Most European DB pensions are cashflow negative

Over 70% of UK defined benefit (DB) pension schemes are cashflow negative, with more benefits being paid out than contributions being received, while in Europe as a whole the figure stands at 64%.

In the UK, this marks an increase of cashflow-negative DB plans of 7% since 2018. The key driver behind this year-on-year increase is the maturity of these plans, with many now being closed both to new members and new benefit increases.

Throughout Europe, including the UK, 72% of DB pension schemes expect to become cashflow negative within the next ten years, according to the latest asset allocation survey by pensions and investment consultancy firm Mercer.

“Whilst a normal scenario for a DB scheme approaching maturity, being cashflow negative presents some specific challenges as assets need to be properly managed in order to meet cashflow and collateral needs,” the report stated.
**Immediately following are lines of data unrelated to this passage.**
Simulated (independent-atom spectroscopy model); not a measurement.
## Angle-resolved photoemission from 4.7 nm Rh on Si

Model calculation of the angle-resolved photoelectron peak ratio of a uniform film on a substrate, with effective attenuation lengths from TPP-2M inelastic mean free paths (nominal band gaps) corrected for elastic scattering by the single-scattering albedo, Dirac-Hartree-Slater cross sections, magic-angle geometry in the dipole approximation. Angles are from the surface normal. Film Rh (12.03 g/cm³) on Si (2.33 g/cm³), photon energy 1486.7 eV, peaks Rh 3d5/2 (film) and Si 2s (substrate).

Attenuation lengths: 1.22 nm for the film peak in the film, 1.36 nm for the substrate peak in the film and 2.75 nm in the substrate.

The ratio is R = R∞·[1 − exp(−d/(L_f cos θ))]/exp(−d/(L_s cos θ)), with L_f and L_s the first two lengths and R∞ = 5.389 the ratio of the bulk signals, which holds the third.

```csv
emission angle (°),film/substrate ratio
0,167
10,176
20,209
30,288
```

Disinvesting assets remained the most common method to meet cashflow requirements amongst 91% of respondents – yet this year has also seen increases in alternative ways to meet liabilities.

Nearly 50% of respondents now leverage investment managers to distribute income from investments. Back in 2018, 43% employed this tactic.

“While 2019 has so far been marked by cautious optimism, investors need to be very aware of an ever-evolving macro-economic and political backdrop,” said Mercer’s chief investment officer in the UK, Jo Holden.